BIG DATA
RIKEN integrates oscillators into qubit-readout methods
An oscillator once used to build early computers could become a core part of quantum supercomputers
At the dawn of the era of solid-state electronics, a variety of promising technologies were competing to supplant the then-ubiquitous vacuum tube. The transistor quickly proved to be the fastest and most practical of these technologies. Yet as demonstrated by Zhirong Lin and Tsuyoshi Yamamoto from the RIKEN Center for Emergent Matter Science and their colleagues, one of the abandoned solid-state technologies, the parametric phase-locked oscillator (PPLO), could enjoy a revival as a core component of quantum supercomputers.
The PPLO, a technology used since the early development of digital computers more than half a century ago, is based on a simple resonant circuit consisting of two active components, typically an inductor and a capacitor. When the strength of one of these components was tuned very rapidly, the PPLO would begin to oscillate in a way that allowed digital information to be encoded in two stable oscillation states. PPLOs were used in some early Japanese computers, but the transistor eventually won out due its superior speed.

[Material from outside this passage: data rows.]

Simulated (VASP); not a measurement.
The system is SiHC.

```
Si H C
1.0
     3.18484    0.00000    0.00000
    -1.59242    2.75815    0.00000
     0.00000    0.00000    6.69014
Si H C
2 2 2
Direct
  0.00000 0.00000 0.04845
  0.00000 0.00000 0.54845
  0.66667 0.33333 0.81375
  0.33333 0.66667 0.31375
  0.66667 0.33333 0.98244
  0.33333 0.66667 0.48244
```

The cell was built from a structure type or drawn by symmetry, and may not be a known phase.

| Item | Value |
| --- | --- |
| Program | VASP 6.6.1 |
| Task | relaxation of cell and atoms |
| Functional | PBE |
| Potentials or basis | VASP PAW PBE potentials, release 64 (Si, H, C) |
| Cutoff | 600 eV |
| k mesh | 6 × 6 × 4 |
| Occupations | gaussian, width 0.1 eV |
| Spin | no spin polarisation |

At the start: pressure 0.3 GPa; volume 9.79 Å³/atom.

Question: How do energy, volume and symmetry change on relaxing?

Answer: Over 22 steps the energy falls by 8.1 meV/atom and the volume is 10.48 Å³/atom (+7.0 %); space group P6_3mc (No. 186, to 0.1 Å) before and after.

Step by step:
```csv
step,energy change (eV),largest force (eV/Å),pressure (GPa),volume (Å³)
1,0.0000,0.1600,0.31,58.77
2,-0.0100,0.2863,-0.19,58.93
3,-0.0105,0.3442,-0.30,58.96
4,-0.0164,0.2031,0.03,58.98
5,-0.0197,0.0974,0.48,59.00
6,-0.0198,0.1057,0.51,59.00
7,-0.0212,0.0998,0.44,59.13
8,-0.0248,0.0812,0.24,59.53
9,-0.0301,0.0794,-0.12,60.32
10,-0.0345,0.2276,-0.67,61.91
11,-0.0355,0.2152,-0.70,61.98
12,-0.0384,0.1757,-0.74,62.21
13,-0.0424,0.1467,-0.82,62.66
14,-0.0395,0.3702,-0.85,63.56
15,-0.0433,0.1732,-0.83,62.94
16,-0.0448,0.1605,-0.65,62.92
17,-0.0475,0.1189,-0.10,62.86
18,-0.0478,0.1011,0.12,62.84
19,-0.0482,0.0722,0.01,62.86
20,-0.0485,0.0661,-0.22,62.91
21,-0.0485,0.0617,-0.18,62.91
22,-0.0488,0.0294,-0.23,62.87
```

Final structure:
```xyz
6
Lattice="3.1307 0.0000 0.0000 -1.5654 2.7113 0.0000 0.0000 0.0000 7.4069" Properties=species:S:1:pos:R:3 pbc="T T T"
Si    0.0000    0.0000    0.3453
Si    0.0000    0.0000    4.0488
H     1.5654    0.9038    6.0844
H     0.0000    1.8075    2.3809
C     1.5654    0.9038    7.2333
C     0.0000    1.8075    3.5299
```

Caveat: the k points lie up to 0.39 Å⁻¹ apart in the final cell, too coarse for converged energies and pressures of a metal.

The ability of PPLOs to detect binary signals and store digital information in the form of two distinct phases of oscillation makes them particularly suitable for reading the state of a quantum bit, or ‘qubit’—the core element of a quantum computer. The power of a qubit is its ability to be in two or more states at once, which potentially allows for the execution of parallel computations at enormous speed. However, qubits are also notoriously fragile, and even reading a qubit’s state incorrectly can corrupt the information it contains.
Lin, Yamamoto and their colleagues integrated a PPLO circuit into the measurement scheme for a superconducting qubit using a superconducting waveguide and a superconducting quantum interference device (SQUID) termination. The capacitance of the waveguide, combined with the inductance of the SQUID, created the resonant conditions necessary for the PPLO to function.
Using their PPLO circuit, the researchers were able to accurately measure the state of a qubit without destroying it. The information readout could then persist in the PPLO even if the qubit underwent a transition to a different state. The PPLO approach also proved to be significantly faster than other qubit reading schemes.
“This result opens a new field of research for PPLOs,” says Lin, “and the new readout technique is a valuable addition to existing qubit-readout methods.” With further development, PPLO technology could be applied to practical quantum error-correction protocols, which are considered essential for useful, large-scale quantum computers.